The US would not support abortion when a woman or girl has been raped and family planning programmes should offer alternatives to terminations, a senior policy adviser has told a conference in Nairobi.
In a statement that has emboldened anti-choice groups in the city, Valerie Huber, the US special representative for global women’s health, told a summit on population and development that her country sought to combat gender-based violence by investing in programmes that respected the rights of women and girls, but didn’t compromise “the inherent value of every human life – born and unborn”.
She added that her statement was not an endorsement of the three-day summit, held to mark the 25th anniversary of the International Conference on Population and Development (ICPD), where world leaders have pledged to redouble efforts to end preventable maternal death, satisfy family planning demand and stop violence and harmful practices.
The conference, which began on Tuesday, has attracted opposition from anti-choice groups, who held their own events in the city.
More than 100,000 people have signed a petition to reject “the pro-abortion and sexualisation agenda at [the] ICPD+25 Nairobi summit”.

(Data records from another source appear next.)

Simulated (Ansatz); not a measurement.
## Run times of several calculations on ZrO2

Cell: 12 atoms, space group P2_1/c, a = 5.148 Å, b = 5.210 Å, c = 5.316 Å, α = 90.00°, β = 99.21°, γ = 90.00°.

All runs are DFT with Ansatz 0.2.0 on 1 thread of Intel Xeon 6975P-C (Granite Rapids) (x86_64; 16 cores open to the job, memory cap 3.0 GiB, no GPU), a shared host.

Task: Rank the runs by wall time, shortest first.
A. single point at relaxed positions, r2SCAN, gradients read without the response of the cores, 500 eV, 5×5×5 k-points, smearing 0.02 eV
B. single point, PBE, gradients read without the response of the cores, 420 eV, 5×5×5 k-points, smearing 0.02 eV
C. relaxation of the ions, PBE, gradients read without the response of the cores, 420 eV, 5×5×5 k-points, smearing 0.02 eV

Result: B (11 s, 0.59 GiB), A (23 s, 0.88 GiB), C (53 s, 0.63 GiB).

A “pro-life and pro-family march”, organised by the Kenya Christian Professional Forum and planned for Thursday, was postponed by police for security reasons.
“They [organisers] never allowed us, the pro-life and pro-family people, inside the ICPD25 summit. We were going to protest from the summit,” said Ann Kioko, campaigns director for CitizenGo in Africa.
“We don’t agree with the agenda of ICPD25. We have made it very clear that its agenda is not [what] we stand for. Even the president has made it very clear, saying we have to stand for the family. Even members of parliament and members of the church have spoken very clearly. The US has spoken against the event.”
In her statement, Huber, an advocate of abstinence-only sex education, said the US remained committed to preventing child marriage, female genital mutilation and people trafficking.
She added that while the US was committed to continued funding for family planning, programmes should offer women alternatives to abortion.
“The US is committed to promoting a healthy understanding of child spacing and non-coercive family planning to help couples either achieve or prevent pregnancy. The US is the largest bilateral funder for family planning. That hasn’t changed,” said Huber.
“Our global health programmes, including those for family planning, are consistent with the ICPD pronouncement that abortion is not a method of family planning and that programmes should seek to provide women alternatives to abortion.”
Her comments came as more than 200 organisations from over 50 countries published a call to action to demand urgent advances in sexual and reproductive rights around the world.
The list of demands included full access to information, means and support for any woman who wants an abortion, guaranteed universal health coverage, bodily autonomy, and a recognition that access to the full range of sexual and reproductive health and rights “is the bedrock of gender equality”.
The statement also called for the recognition of sexual rights as human rights, the protection of refugees, urgent action to address the climate crisis and more money for feminist, LGBT and disability groups.
The call to action specifically recognised the rights of adolescents – particularly girls, transgender, and gender non-confirming adolescents – to access the information, programmes and services they need to control their bodies.
“Though we’ve made significant progress since Cairo, for too many, the promise of ICPD remains unfulfilled,” said the authors of the call to action, which include the Asian-Pacific Resource and Research Centre on Women, Development Alternatives with Women for a New Era, Fiji Grassroots Feminist Network, International Women’s Health Coalition, and Realizing Sexual and Reproductive Justice.
“We must go further and be bolder in our demands. The time is now to commit to a new agenda that recognises intersecting forms of discrimination and offers actionable and sustainable solutions to achieve gender equality.”